Doug Henwood wrote:
>
> andie nachgeborenen wrote:
>
> >Those profits do not come from
> >redistributing surplus created by other capitalist's
> >workers. They come from overcharging consumers.
>
> By the way, even though Wal-Mart has very substantial market power,
> it's been using that power to drive down wages & prices. About the
> only major "monopoly" I can think of right now that's overcharging
> consumers is Microsoft - and a lot of its consumers are businesses,
> not individuals.
As I understand it, the whole of the critique of Marx's LTV is that it can't explain prices. And Marx's sort of attempt in Cap III to translate values into prices gives grounds in Marx himself for that critique.
Fredy Perlman (a Marxist-Anarchist), in his Introduction to Rubin, gives a pretty persuasive argument that the theory of surplus value is about the structure of daily life under capitalism, not prices. I give several paragraphs:
The Soviet economic theorist and historian I.I. Rubin suggested a definition of political economy which has nothing in common with the definitions of economics quoted above. According to Rubin, "Political economy deals with human working activity, not from the standpoint of its technical methods and instruments of labor, but from the standpoint of its social form. It deals with production relations which are established among people in the process of production."5In terms of this definition, political economy is not the study of prices or of scarce resources; it is a study of social relations, a study of culture. Political economy asks why the productive forces of society develop within a particular social form, why the machine process unfolds within the context of business enterprise, why industrialization takes the form of capitalist development. Political economy asks how the working activity of people is regulated in a specific, historical form of economy.

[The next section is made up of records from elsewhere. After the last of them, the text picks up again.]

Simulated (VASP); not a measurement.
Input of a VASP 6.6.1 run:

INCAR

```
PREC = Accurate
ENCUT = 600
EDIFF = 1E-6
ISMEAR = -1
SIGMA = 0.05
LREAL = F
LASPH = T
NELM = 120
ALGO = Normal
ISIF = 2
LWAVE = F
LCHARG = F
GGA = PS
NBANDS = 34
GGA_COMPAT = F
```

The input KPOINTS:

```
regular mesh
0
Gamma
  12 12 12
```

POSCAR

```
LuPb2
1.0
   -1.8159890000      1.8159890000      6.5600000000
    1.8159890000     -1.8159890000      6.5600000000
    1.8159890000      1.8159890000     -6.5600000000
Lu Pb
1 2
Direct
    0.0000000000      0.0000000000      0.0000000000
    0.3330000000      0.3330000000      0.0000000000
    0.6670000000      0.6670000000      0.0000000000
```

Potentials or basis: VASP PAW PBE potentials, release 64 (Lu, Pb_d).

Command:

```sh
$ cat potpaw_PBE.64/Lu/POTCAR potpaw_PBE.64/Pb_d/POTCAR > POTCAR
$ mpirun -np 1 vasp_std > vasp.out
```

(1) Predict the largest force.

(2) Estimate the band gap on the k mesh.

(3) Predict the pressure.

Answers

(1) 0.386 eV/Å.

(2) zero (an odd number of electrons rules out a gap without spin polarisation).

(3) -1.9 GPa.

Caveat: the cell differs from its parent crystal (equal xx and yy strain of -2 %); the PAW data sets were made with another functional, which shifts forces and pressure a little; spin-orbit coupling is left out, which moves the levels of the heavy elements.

The contemporary American definitions of economics quoted earlier clearly deal with different problems, raise different questions, and refer to a different subject matter from that of political economy as defined by Robin. This means one of two things: (a) either economics and political economy are two different branches of knowledge, in which case the "replacement" of political economy by economics simply means that the American practitioners of one branch have replaced the other branch, or (b) economics is indeed the new name for what "used to be called" political economy; in this case, by defining economics as a study of scarcity, prices, and resource allocation, American economists are saying that the production relations among people are not a legitimate subject for study. In this case the economists quoted above are setting themselves up as the legislators over what is, and what is not, a legitimate topic for intellectual concern; they are defining the limits of American knowledge. This type of intellectual legislation has led to predictable consequences in other societies and at other times: it has led to total ignorance in the excluded field of knowledge, and it has led to large gaps and blind spots in related fields of knowledge.
A justification for the omission of political economy from American knowledge has been given by Samuelson. In the balanced, objective language of an American professor, Samuelson says: "A billion people, one-third of the world's population, blindly regard Das Kapital as economic gospel. And yet, without the disciplined study of economic science, how can anyone form a reasoned opinion about the merits or lack of merits in the classical, traditional economics?"6If "a billion people" regard Das Kapital "as economic gospel" it t is clearly relevant to ask why only a few million Americans regard Samuelson's Economics "as economic gospel". Perhaps a balanced objective answer might be that "a billion people" find little that is relevant or meaningful in Samuelson's celebrations of American capitalism and his exercises in two-dimensional geometry, whereas the few million Americans have no choice but to learn the"merits in the classical, traditional economics". Samuelson's rhetorical question ""-'And yet, without the disciplined study of economic science, how can anyone form a reasoned opinion about the merits - is clearly a two-edged sword, since it can be asked about any major economic theory, not merely Samoelson's: and it clearly behooves the student to draw his own conclusion and make his own choice after a "disciplined study" of all the major economic theories, not merely Samuelson's.
Although Samuelson, in his introductory textbook, devotes a great deal of attention to Marx, this essay will show that Samuelson's treatment hardly amounts to a "disciplined study" of Marx's political economy.
The present essay will outline some of the central themes of Marx's political economy, particularly the themes which are treated in Rubin's Essays on Marx's Theory of Value. Robin's book is a comprehensive, tightly argued exposition of the core of Marx's work, the theory of commodity fetishism and the theory of value. Robin clarifies misconceptions which have resulted, and still result, from superficial readings and evasive treatments of Marx's work.
Marx's principal aim was not to study scarcity, or to explain price, or to allocate resources, but to analyze how the working activity of people is regulated in a capitalist economy. The subject of the analysis is a determined social structure, a particular culture, namely commodity-capitalism, a social form of economy in which the relations among people are not regulated directly, but through things. Consequently, "the specific character of economic theory as a science which deals with the commodity capitalist economy lies precisely in the fact that it deals with production relations which acquire material forms." (Rubin, p.47).***** [There may be misprints in this cybertext: I have corrected the citation from Robin to Rubin.]